Egypt in final stage of monorail review

18 July 2016

Canadian and Chinese firms vying for contract

The Prime Minister’s office in Egypt has requested the two firms competing for the contract to build, finance, operate and maintain a monorail in Greater Cairo to present their final technical and financial offers with a view to awarding the contract soon.

MEED earlier reported that two consortiums, one led by Canada’s Bombardier and the other by China Gezhouba Group Corporation (CGGC), have submitted an offer for the contract in 2015.

The Prime Minister’s office will decide on the winning bidder based on the final offer that will be presented by both groups according to three variations of daily passenger volumes: one for 200,000, another for 250,000, and a final one for 300,000, according to a local media report.

The planned monorail will extend 35 kilometres from 6th October City and Sheikh Zayed City with the transport networks in Greater Cairo. Government authorities earlier specified that the line will run 52km.

The project was initially being supervised by the Ministry of Housing, Utilities and Urban Development, which prematurely announced in May 2015 that it had commissioned the Canadian-led team to build the project. Egypt’s Ministry of Transport (MoT) subsequently took over the scheme in late 2015, and said it would be working closely with the Housing Ministry on the implementation. CGGC subsequently made its offer.

It is understood both groups have initially proposed an engineering, procurement and construction (EPC)-cum-finance approach, with the Chinese group understood to have proposed providing loans through Export-Import Bank of China.

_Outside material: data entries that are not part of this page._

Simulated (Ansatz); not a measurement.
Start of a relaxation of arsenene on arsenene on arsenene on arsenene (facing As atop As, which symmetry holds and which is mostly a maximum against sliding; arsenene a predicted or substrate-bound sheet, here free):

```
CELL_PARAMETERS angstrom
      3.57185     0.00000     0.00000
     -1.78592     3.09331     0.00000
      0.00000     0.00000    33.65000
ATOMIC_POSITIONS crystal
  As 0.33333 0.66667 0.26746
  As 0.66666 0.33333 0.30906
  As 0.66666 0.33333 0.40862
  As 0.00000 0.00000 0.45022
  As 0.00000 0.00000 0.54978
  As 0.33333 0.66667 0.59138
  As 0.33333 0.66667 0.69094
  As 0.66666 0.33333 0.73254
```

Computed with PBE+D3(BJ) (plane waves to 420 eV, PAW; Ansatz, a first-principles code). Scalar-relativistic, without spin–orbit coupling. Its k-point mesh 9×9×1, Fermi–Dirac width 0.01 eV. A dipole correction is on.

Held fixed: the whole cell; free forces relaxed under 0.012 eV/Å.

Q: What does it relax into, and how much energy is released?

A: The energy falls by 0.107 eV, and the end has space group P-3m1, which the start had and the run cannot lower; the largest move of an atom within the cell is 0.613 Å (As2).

If the proposed EPC-cum-finance model is not approved by parliament, then a build-operate-transfer (BOT) model that would require an open tender could be considered, MEED was told in January.

In October 2015, local media reported that a consortium of 10 banks had submitted an offer to fund half of the project cost at £E6.6bn ($822m).The offer was submitted to the New Urban Communities Authority (Nuca), an agency affiliated with the housing ministry, which was understood to have agreed to fund the scheme and repay the banks over a 14-year period.